The new Tumblr blog 'My Startup has 30 Days to Live' has captured the attention of the business blogging world. In it, the hitherto anonymous author recounts his company's tragic path from a lean, boot-strapped start-up to a bloated, VC-funded mess that is a month away from catastrophe. Though there are only five posts so far, the brutally honest writing pulls you into the mindset of that nameless entrepreneur staring into the precipice as their business crumbles around them. This blog seems to really dig into many of the fears that entrepreneurs face daily -- the loss of control, the fate of their team, and the possible end of the business they built with their blood, sweat, and tears. The reality, unfortunately, is that businesses fail -- only a third of new businesses survive their first ten years -- and learning how to handle a failing business is as important as knowing how to run a successful one. With that in mind, if you do find yourself at the helm of a sinking ship, there are a few things you should do.
Try Not to Panic
This may seem like an easy thing for the CEO of a successful company to say, but I've had my share of scary moments and close calls. When I mortgaged my house to buy MyCorp, I completely threw myself into re-building and re-modeling the company because, if I failed, I wouldn't have a house. Worse, my children wouldn't have a home. Losing a business could mean losing a lot more when it comes to your personal assets, and the thought of that alone is enough to be paralyzed by fear. But if you are gripped in a panic attack, you aren't thinking clearly. You are stuck on the 'what if,' when really you need to focus on the 'what now.' Realizing your business is failing is frightening, but there is still time to turn things around. Try your best to stay calm -- the coming months are going to be very, very hard and you'll need to stay focused and level-headed as much as possible.

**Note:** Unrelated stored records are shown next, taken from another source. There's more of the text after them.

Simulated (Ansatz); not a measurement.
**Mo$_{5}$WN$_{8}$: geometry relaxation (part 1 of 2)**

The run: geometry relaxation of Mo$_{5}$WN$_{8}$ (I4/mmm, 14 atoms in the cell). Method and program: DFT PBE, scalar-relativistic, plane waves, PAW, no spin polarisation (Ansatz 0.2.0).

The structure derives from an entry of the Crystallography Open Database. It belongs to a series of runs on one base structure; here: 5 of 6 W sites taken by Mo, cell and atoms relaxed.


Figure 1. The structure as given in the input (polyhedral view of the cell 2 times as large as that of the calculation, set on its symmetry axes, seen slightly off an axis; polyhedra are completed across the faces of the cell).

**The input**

A good business owner cares about their team, and when money begins to get tight, one of the first things you are going to need to address is whether or not you'll have to fire anyone. These are the men and women who helped you build your business, and worrying about their future is completely understandable. But cuts have to be made, or money is just going to dry up even faster, giving you less time to get your business back on track. Plus, if things go well, you can always hire them to come back on board. Cuts shouldn't only be made to your team either -- look at your product line and figure out what is selling, and what isn't. Are there products or services that you really just can't seem to sell? Cut them out of your business, and focus on what you have a history of success with. This may tighten how much money you bring in, but if you focus on what your company does best, those sectors can grow and make up the difference.
Create an Exit Strategy
All entrepreneurs, successful or otherwise, should have an exit strategy. I know this might sound like the captain fleeing their ship as it sinks into the ocean, but when your business is facing its last days, you don't want your future to be as bleak as your company's. When things begin to get so shaky that you think you'll never be able to recover, start looking for potential buyers and sell at a loss. This isn't ideal, but it gives you a way out, some money to help pay off debts, and maybe even a small source of funding to start a new business if you think you can handle another try. You should always do everything you can to turn things around, but if that's impossible, then know how to bow out without being caught in the wake your business leaves behind.
The author of the blog that inspired this post ended their first entry with the words 'I'm Scared.' And it's those two words that sum up how nearly every business owner feels as they watch their numbers dip into the red. If you can stay calm, trim your start-up, and make operations extremely lean, you might be able to begin climbing out of that hole. But every entrepreneur should also keep an exit strategy in place just in case the company can't be righted. It is natural to be afraid of the possible end to your livelihood, but if you can use that fear to turn things around, or at least learn from the failures of this venture, your foray into business will have had a positive outcome.